Get your phone out and ready, because life is happening all around you and, if you're not careful, you might miss the opportunity to catch that perfect Instagram post.
Hold your camera in front of your face every second of every day. Don’t ever let yourself be caught off guard, and be prepared to document everything. Save it for prosperity. When you get the chance, take pictures of that sunset off in the distance, video the band at the concert, and take a selfie with the famous actor. By capturing these moments you can surely live in them for forever. Any time you please, you can look back and reflect on all your amazing adventures.
Take a minute now to scroll through your camera roll and admire the precious pictures you so whole heartedly worked for. Do you remember? Do you feel that same excitement? Can you hear your laughter? Can you recall the joy?
No. You can’t, and it’s OK to admit it. The truth is, in your fight to capture the moment perfectly, you forgot to actually live it. If you can honestly say that some portion of those memories did not involve how you had to fidget with your camera beforehand, the urgency to snap the picture on time, the search for the right lighting, the time spent deliberating over the filter, and the number of likes you received, then props to you.
For the rest of you, you’re getting no judgement here. I understand that getting caught up in all of that happens and it is the society we live in. With the new (in terms of history, but maybe not in terms of our lifetime) necessity of having high resolution cameras at our fingertips, society has become mesmerized by the idea of pictures, and more specifically, sharing these pictures with our peers. As if we weren't enthralled with the wonders of a smartphone already, right? Where it previously was the hub for all the communication, planning, and google searching of our lives, we're now letting it be the only thing to experience them as well.

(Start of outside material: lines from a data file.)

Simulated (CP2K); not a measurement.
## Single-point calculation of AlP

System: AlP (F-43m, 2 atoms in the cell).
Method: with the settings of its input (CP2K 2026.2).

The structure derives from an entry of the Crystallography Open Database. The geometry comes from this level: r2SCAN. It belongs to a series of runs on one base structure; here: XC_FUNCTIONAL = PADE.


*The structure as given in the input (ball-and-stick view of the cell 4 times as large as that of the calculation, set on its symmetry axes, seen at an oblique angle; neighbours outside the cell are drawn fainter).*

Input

We have to stop and ask, what does life really look like through a lens? Well, it depends. Is your selfie game strong? Because if so, you’re probably considered conceited. Do you take a million pictures with your sorority sisters? You’re probably considered a brat. Are your pictures perfectly airbrushed, edited and captioned? Well, you’re probably a try-hard, or my personal favorite term: fake.
Truthfully, life through the lens is a judgmental one full of envy and hate. We spend a good amount of our time so focused on the lives that others are trying to portray through their 8-megapixel “iSight” camera that we aren’t enjoying our own. In some even more severe cases, we allow ourselves to succumb to the ruse as well. More interested in the long post we can write on Facebook about a family trip or an awards ceremony than the event itself, we tend to find ourselves present in body and absent in mind, which brings me back to my point: Why are we allowing the drive to capture and share our lives mask the drive to enjoy them? Why are we more concerned with portraying that we had fun at the beach than actually having fun there? Why are we more concerned with having witty captions than actually having wit?
Another pearl of truth here, I don’t know. I don’t know why we make everything a competition and why it’s all so skin-deep, and odds are you don’t either. We’ll never know how we spiraled into this corrupt and crazy world, and we’ll never know who to fully blame.
What I do know is that we can end it just as swiftly as we started it. So maybe it’s time for some re-focusing instead of auto-focusing, and the first step is pretty easy. Stop worrying about living and live. Put the camera — and we all know I mean phone — down. Be aware of what's going on around you and document it mentally instead of socially. Forget about how it looks on the outside. Experience it on the inside. Appreciate the way it feels, and smells, and sounds in addition to the way it may appeal to our eyes and the eyes of others.
When you get the chance, admire that sunset off in the distance, listen to the band at the concert, and take a minute to talk with the famous actor. See life through the perspective of your eyes instead of the one in your camera. Maybe with this small step to quit concerning ourselves with acquiring tangible proof that we had a good time, we can actually have one. A camera roll full of perfect pictures and no memories is really just empty — and what good is that for anyone?